The school decided it wanted to keep its fossil fuels investments, a move that was met with scorn from environmental activists who are pushing for educational institutions to go green with their endowments.

“I do not believe, nor do my colleagues on the [school’s board], that university divestment from the fossil fuel industry is warranted or wise,” President David Faust said a letter. “The endowment is a resource, not an instrument to impel social or political change.”

“We should also be clear-sighted about the risks that divestment could pose to the endowment’s capacity to propel our important research and teaching mission,” Faust wrote. “Significantly constraining investment options risks significantly constraining investment returns. The endowment provides more than one-third of the funds we expend on University activities each year.”

Faust added that universities own a small portion of fossil fuel investments, so dumping them would not harm the fossil fuel industry.

“[S]uch a strategy would diminish the influence or voice we might have with this industry. Divestment pits concerned citizens and institutions against companies that have enormous capacity and responsibility to promote progress toward a more sustainable future,” Faust added.

However, Faust’s remarks were denounced by environmentalists who argued that not only would Harvard be better off financially by divesting of fossil fuels, but that the school would be doing the right thing.

“Well, not unexpected,” said Bill McKibben, a Harvard graduate and founder of the activist group 350.org, which helped fuel the divestment campaign. “It took Harvard five years to figure out it didn’t want to be involved with apartheid in South Africa; one hopes that the efforts of students, faculty, and alumni mean this will happen more quickly.”
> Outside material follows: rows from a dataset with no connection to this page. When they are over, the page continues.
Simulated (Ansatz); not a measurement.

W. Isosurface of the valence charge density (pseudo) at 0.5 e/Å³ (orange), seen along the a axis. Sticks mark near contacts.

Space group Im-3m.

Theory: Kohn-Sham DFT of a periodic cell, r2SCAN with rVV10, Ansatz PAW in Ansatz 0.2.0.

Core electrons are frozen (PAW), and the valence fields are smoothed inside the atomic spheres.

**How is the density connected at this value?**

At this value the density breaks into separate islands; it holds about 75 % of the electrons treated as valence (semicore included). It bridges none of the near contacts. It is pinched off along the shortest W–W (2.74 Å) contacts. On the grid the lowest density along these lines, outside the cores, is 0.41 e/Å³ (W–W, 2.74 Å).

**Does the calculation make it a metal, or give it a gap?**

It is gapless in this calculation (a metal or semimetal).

McKibben and the activists at 350.org claim that students at more than 300 schools are pressuring educational institutions to divest themselves from fossil fuels — which they argue drive global warming.

Most schools have opted not to sell off lucrative fossil fuel investments which support many endowments and scholarships. Some smaller schools like Unity College in Maine and Hampshire College in Massachusetts have supported the campaign.

350.org points to an Associated Press article which found that “[a]n endowment of $1 billion that excluded fossil fuel companies would have grown to $2.26 billion over the past 10 years, but an endowment that included investments in fossil fuel companies would have grown to $2.14 billion.”

However, a study by Senecon found that while oil and natural gas stocks made up only 2.1 percent of university endowments, those investments generated 5.7 percent of all endowment gains in between 2010 and 2011.

The study also found that oil and natural gas stocks showed 53 percent returns — outperforming endowments as a whole as well as the performance of the S&P 500.

“The Sonecon study on college and university ownership of oil and natural gas company stock found that for more than a decade America’s colleges and universities have enjoyed strong returns from their investments in America’s oil and natural gas companies,” John Felmy, chief economist at the American Petroleum Institute.

“Indeed, university and college investments in oil and gas firms outperformed the endowments as a whole and outperformed every other asset class examined in their endowments,” Felmy added.